Ireland and France, a Bountiful Friendship
Literature, History and Ideas. Essays in honour of Patrick Rafroidi
21.6 x 13.8 cm. xii, 221 pp. 1992 Irish Literary Studies series (ISSN 0140-895X) volume 42
Ireland and France, A Bountiful Friendship: Literature, History and Ideas is a collection of essays looking at 'Irish matters' in a new and exciting way. Accepting the historical significance of France as a catalyst for Irish genius and a fertile field for missionaries, wild geese and assorted Irish expatriates, the book explores compatibilities and contrasts between the Irish and the French. Has French republicanism come to life again in the IRA? Are Paisley and Le Pen mirror images of each other or of `national' impulses? If Irish intellectual history is imbricated with the Enlightenment and the counter-reformation, how do we read Edmund Burke?

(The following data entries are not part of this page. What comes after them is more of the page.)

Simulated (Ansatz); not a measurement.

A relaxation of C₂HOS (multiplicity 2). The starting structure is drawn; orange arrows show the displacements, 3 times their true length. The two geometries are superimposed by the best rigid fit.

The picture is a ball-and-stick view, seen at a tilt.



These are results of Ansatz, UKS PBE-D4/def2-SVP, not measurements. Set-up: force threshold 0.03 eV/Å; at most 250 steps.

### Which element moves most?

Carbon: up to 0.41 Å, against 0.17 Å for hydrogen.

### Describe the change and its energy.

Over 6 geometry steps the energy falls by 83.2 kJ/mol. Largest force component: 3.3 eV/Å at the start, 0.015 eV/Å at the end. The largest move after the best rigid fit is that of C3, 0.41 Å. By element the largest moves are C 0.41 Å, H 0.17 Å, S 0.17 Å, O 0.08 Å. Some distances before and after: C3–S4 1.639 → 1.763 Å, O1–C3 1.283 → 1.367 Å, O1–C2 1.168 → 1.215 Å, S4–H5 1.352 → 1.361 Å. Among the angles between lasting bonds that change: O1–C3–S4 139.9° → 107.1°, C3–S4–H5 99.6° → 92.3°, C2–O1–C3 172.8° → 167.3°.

If Irish writers from Wilde to Beckett seem equally at home in French and in English perhaps this suggests the value of tracing the footsteps of others: Charles Maturin, John Banim, James Stephens, Denis Devlin and Derek Mahon, whose work in varying ways draws upon and mediates French influence. On the other hand, a French perspective on things Irish, as in several essays included here, provides new insights and assessments, new versions of understanding.
The inspiring presence of this book is the late Patrick Rafroidi, whose study of Irish romanticism has become a standard work and who has proven himself among the best French commentators on Irish culture in recent times. As Rafroidi's family history and career exemplified Irish-French interactions, so these essays in his honour celebrate the fruitfulness of a long-standing affaire.